Offham church stands next to Church Farm and about half a mile north of the village it serves. Church Farm probably stands on the site of the manor house. There are no other houses nearby. Churches remote from their settlements are common in Kent (eg Horsmonden, East Peckham, Challock). The village must once have clustered round the church but moved away to a more convenient site at some point in the medieval period.
The church now consists of a short nave with a south porch and a rather longer chancel with a tower on its north side. The nave is Norman, the chancel 13th century as can be seen from its lancet windows, the most westerly of which has been converted into a ‘low-side’ window in the 14th century. The east window with its elaborate tracery is Victorian. The most common positions for towers in medieval churches are over the crossing or at the west end. In Kent, as here, other positions are quite common. Chelsfield, Harrietsham and Dartford, for instance, all have or had north towers.
The whitewashed interior, lit by windows most of which have clear glass, is numinous and beautiful. The nave formerly had a south aisle: the outline of its arcade can be seen embedded in the south wall. Above it is a blocked early 12th century window – there are more such windows in the north wall. The church was presumably truncated because of a fall in population. There are other examples of this elsewhere in the county eg Chalk, Chevening and Kenardington.
The chancel arch is a 14th century replacement for a much bigger Norman predecessor, the outline of which can be seen above the present arch. There are tiny squints on each side of the arch which would have allowed at least some of the congregation seated in the nave to see the elevation of the host at the chancel altar – the key point in the medieval mass. The stone corbel to the left of the arch would have supported the rood loft.

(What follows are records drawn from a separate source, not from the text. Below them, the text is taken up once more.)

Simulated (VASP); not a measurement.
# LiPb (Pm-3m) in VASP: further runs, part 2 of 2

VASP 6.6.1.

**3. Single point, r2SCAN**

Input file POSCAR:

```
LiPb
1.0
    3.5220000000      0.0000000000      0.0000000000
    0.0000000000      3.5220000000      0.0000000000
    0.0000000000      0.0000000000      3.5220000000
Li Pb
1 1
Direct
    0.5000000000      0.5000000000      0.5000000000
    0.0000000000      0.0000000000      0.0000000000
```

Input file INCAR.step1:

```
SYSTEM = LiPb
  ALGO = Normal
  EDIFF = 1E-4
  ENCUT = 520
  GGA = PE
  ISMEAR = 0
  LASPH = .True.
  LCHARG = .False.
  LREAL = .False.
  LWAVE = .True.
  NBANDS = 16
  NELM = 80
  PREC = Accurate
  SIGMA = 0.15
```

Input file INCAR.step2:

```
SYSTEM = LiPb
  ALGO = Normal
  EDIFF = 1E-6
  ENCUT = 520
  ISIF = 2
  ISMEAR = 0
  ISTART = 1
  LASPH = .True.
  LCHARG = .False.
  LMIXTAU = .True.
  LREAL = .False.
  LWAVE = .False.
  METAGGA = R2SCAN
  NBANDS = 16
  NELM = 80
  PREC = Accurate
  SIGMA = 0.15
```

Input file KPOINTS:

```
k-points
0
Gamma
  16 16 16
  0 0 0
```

The tracery of the east window was probably inserted in the restoration of 1872. It is filled with jewel-like glass of 1907 designed by Burlison and Grylls. Photograph 5 depicts St Michael and photograph 6 Dr William Henry Addison and his wife, whom the glass commemorates. Addison, who came from Offham, had emigrated to Natal in 1849.
The inscription on this pretty monument to Eliza Spearman, who died in December 1800, tells us that she ‘met with an instant and untimely Death …… by the overturning of a Stage Coach near Woolwich’.
This headstone in the churchyard lies just east of the porch. It commemorates Mary Smith, who died in 1760 and shows a rather rustically carved angel blowing the last trump – a piece of folk art. There are similar stones nearby. Headstones like this occur in large numbers across Kent, though often less well preserved than this one. There is a particularly fine collection at St Michaels, East Peckham.